A similar problem on stackoverflow is here, but no answer is useful.
As this tutorial shown, the output of multi-gpus will be concatenated on the dimension 0, but I don’t know why does it not work in my code.
model = T2T(......) # T2T is a sub class of nn.Module
if torch.cuda.device_count() > 1:
print("Using", torch.cuda.device_count(), "GPUs!")
model = torch.nn.DataParallel(model)
model = model.to(device)
optimizer = torch.optim.Adam(model.parameters(), lr=1e-4)
train_loader = DataLoader(......)
......
epoch_steps = len(train_loader)
STEPS = train_epochs * epoch_steps
train_loader = cycle(train_loader)
......
for step in range(STEPS):
batch_data = next(train_loader)
optimizer.zero_grad()
labels = batch_data['labels'].to(device)
......
probs = model(......)
# calculate loss using labels and probs
When calculating loss, I got an error, the batch size of labels and probs are not the same. The shape of labels is [64,…] and the shape of probs is [32,…]. I am using 2 gpus, so I guess the output of multi-gpus are not concatenated.
What is the shape of the input? The nn.DataParallel model would split the input in dim0 and concatenate it afterwards. If the input has a batch size of 32, the output would have the same shape.
Sorry for the late reply, I have already fixed the problem but the actual reason remains unknown. The model has many params as above, but the first dimensions of them are all batch_size, and the current value is 64.
One exception is the sequence_mask tensor, it has shape [1, n, n] and the elements on and below the main diagonal are all zeros (it is used to do the sequence masking in multi-head attention). The batch_size of it is set to 1 because I have noticed that DataParallel model will split the input in dim0, and I hope all devices will get the same sequence_mask.
After I change the first dimension of sequence_mask to batch_size(64 for now), the problem is fixed. Specifically, I use tensor.repeat(batch_size, 1, 1) instead of tensor.unsqueeze(0) to generate the batch_size dimension as before. After that, the first dimension of the output of the DataParallel model (probs in the code) becomes 64 instead of 32. I don’t know the exact reason due to my unfamiliarity of DataParallel, it would be so helpful if you could tell me, thanks a lot.
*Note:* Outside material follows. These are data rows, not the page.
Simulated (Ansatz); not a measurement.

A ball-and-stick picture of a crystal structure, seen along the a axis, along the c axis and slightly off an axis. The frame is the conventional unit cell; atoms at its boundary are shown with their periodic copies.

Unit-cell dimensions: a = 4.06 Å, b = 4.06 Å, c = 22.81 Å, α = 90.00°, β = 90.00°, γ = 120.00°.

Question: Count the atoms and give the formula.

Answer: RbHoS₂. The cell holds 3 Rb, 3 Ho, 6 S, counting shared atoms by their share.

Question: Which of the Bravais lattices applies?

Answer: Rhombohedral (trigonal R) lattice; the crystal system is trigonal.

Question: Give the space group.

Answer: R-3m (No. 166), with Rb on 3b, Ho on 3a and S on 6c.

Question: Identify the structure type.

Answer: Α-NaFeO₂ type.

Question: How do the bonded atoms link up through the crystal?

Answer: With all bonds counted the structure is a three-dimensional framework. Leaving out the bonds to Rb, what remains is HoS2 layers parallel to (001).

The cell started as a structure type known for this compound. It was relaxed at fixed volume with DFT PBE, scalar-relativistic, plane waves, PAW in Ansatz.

Your description is right. nn.DataParallel expects all input tensors in the shape [batch_size, *] and will split them in dim0. If you’ve applied broadcasting in the past, repeating the tensor sounds reasonable.
But I still don’t know why can I only get output from one gpu (instead of the concatenation of outputs from all gpus) if I pass a tensor with shape [1, *]
This tensor won’t be split, as dim0 has only a single sample and thus only a single GPU will execute this tensor.
If you want to make sure each GPU gets a chunk of the input tensor, make sure dim0 has at least a size of num_gpus.